Over two years ago I posted Tax the Poor featuring Ari Fleischer’s article in the Wall Street Journal Everyone Should Pay Income Taxes. This same idea is addressed in the blog Powerline (now added to my recommended list) in Is There a Conservative Case for Higher Taxes? by Steven Hayward, July 5, 2011.

Excerpts:

But here’s the case: one problem with our current tax policy is that at the moment the American people as a whole are receiving a dollar of government for the price of only 60 cents.  (I don’t say a “dollar’s worth of government,” but let’s leave that snark for another time.)  Any time you can get a dollar of something at a 40 percent discount, you are going to demand more of it.  My theory is simple: if the broad middle class of Americans are made to pay for all of the government they get, they may well start to demand less of it, quickly.

In other words, if you want to limit government spending, instead of starving the beast, serve the check.  (Well, I can hear everyone now, there’s goes your invitation to Grover Norquist’s Wednesday meetings! True that.) Right now the anti-tax bias of the right has the effect of shifting costs onto future generations who do not vote in today’s elections, and enables liberals to defend against spending restraints very cheaply.  Time to end the free ride.

HKO Comments:

The problem with health insurance is that the consumers sense that they are not spending their own money and they thus over consume.  The employer, the insurance company or too often the government handles the bill.  Hayward cleverly uses the same rationale for the consumption of government services.

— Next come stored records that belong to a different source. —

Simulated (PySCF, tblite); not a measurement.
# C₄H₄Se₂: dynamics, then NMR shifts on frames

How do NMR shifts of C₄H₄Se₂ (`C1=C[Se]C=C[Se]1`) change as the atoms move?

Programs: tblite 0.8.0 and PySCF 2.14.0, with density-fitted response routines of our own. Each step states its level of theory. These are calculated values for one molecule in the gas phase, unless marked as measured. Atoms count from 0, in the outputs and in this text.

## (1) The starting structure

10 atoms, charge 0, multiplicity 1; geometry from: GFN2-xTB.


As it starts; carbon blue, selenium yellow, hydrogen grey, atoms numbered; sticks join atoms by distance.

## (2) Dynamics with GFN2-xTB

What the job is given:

It is clear for anyone who actually cares about facts over ideology that there is simply not enough wealth among the wealthy to fund the deficit.  We know that it is easy to tax the wealthy if we never define who they are.  But the reality of numbers is that it would have to be defined much less than $250,000 to produce anywhere near enough revenues to impact the disastrous deficits at our feet.

Our biggest mistake may have been making the tax system too progressive, giving the lower wage earners discounted services.  It is time to serve them the check.  Perhaps we need to push for a tax increase.  Voters will continue to over consume government services they get at a discount.